0

I want to read a html file line and line and need to store the elements .for textbox i have to store the id,name,type attribute values into some collection. In the same i need to get attributes for checkbox, radiobox etc

Is their any API to parse the html file line by line.

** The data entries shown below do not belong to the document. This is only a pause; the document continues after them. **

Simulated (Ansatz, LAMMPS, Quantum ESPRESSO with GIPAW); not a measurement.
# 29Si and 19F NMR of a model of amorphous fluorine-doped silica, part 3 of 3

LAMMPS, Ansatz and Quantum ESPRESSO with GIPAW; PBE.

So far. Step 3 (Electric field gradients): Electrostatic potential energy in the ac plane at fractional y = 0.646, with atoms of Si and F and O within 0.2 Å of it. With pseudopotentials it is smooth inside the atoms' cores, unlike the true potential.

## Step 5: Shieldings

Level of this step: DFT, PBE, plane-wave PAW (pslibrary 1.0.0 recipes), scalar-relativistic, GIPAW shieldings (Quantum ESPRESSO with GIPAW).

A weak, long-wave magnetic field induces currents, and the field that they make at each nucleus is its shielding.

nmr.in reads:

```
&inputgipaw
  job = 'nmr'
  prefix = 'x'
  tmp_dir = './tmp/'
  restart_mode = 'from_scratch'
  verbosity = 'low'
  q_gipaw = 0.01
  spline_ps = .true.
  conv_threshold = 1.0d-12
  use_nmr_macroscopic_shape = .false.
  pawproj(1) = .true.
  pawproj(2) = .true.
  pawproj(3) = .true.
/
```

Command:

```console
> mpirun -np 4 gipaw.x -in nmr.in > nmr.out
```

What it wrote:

  • Before attempting to parse HTML with anything, take a look at the top answer here: http://stackoverflow.com/questions/1732348/regex-match-open-tags-except-xhtml-self-contained-tags – NickJ Mar 06 '14 at 12:30
  • 1
    Check this out http://stackoverflow.com/questions/2168610/which-html-parser-is-the-best – Laura Mar 06 '14 at 12:34

4 Answers4

2

You can use a DOM Parser and read all Elements and Attributes. Or you could use this library(jsoup) which is based on the DOM Parser.

Klemens Morbe
  • 595
  • 9
  • 24
  • 1
    I would have recommended jsoup, simple and easy to use with very good documentation. +1 – tpbapp Mar 06 '14 at 12:38
  • reading the input elements using jsoup like "doc.getElementsByTag("input")". By using this i am able to read the attribute values. but the problem is, i should not hardcode the word "input" or "form" or "textarea". –  Mar 06 '14 at 12:46
1

Use Class StringBuilder

 StringBuilder contentBuilder = new StringBuilder();
 try {
      BufferedReader in = new BufferedReader(new FileReader("mypage.html"));
      String str;
      while ((str = in.readLine()) != null) {
          contentBuilder.append(str);
      }
      in.close();
 } catch (IOException e) {
      System.err.println("HTML File Read Error: " + e.getMessage());
 }
 String content = contentBuilder.toString();
Jaykumar Patel
  • 26,836
  • 12
  • 74
  • 76
0

No, since that doesn't make sense: HTML has no useful notion of "line". What you need to do is read the HTML element by element.

There are lots of parsers for XML but HTML is a more lenient, so you need a special parser for it. Try JTidy.

Aaron Digulla
  • 321,842
  • 108
  • 597
  • 820
0

NekoHTML is one of the many html parsers that you could use.

Hirak
  • 3,601
  • 1
  • 22
  • 33